Congo ex-rebels, their families head home from Uganda

This picture taken on November 30, 2012 shows M23 rebels withdrawing through the hills having left their position in the village of Karuba, eastern Democratic Republic of Congo. PHOTO | PHIL MOORE | AFP


Uganda's government on Tuesday repatriated 70 Congolese ex-rebels and their families, who had volunteered to return home five years after they were defeated, the foreign ministry said.

The 70 ex-soldiers, as well as 10 family members, had all been members of a rebel group called M23.

"Uganda handed over 70 former combatants of the M23 rebels to the DR Congo government, under the voluntary repatriation programme," Ugandan ministry of foreign affairs spokesman Moses Kasujja told AFP.

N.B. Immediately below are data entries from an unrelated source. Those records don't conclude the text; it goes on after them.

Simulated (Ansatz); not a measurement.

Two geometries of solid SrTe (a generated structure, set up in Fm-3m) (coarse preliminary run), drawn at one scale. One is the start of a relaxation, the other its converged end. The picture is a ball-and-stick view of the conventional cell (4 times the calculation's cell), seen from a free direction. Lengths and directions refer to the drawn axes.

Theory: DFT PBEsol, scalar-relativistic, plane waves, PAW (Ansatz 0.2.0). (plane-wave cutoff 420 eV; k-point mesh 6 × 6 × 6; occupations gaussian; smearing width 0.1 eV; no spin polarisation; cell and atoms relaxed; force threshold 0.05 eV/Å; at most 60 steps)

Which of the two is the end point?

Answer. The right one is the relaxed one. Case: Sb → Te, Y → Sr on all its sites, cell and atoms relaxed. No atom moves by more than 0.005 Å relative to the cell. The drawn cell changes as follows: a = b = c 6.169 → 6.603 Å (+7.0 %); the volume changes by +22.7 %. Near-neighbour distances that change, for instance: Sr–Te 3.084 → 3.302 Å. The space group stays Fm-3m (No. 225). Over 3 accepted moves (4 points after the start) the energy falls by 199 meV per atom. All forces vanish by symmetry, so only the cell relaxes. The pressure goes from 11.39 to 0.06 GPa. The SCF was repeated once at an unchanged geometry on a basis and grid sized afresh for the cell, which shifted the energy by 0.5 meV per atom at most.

He said United Nations officials watched as the group boarded a plane in Uganda's main airport in Entebbe.


The M23 were former members of a Tutsi militia who had been integrated in the Congolese army under a 2009 peace deal. In 2012 they rebelled again, claiming the deal had not been respected.

They briefly seized DR Congo's eastern city of Goma, but a year later they were defeated and forced out of the country by a joint UN and Congolese army offensive.

Several hundred ended up living in a Ugandan-run camp in the west of the country. The 70 who flew back on Tuesday are not the first to go home, with a total of 316 now having been officially repatriated.

However, others went back earlier. In 2017, Human Rights Watch accused the Kinshasa government of recruiting ex-M23 soldiers to suppress protests.

The Democratic Republic of Congo's resource-rich east has suffered nearly two decades of brutal conflict, with neighbouring states backing rebel groups in a civil war against Kinshasa's authority.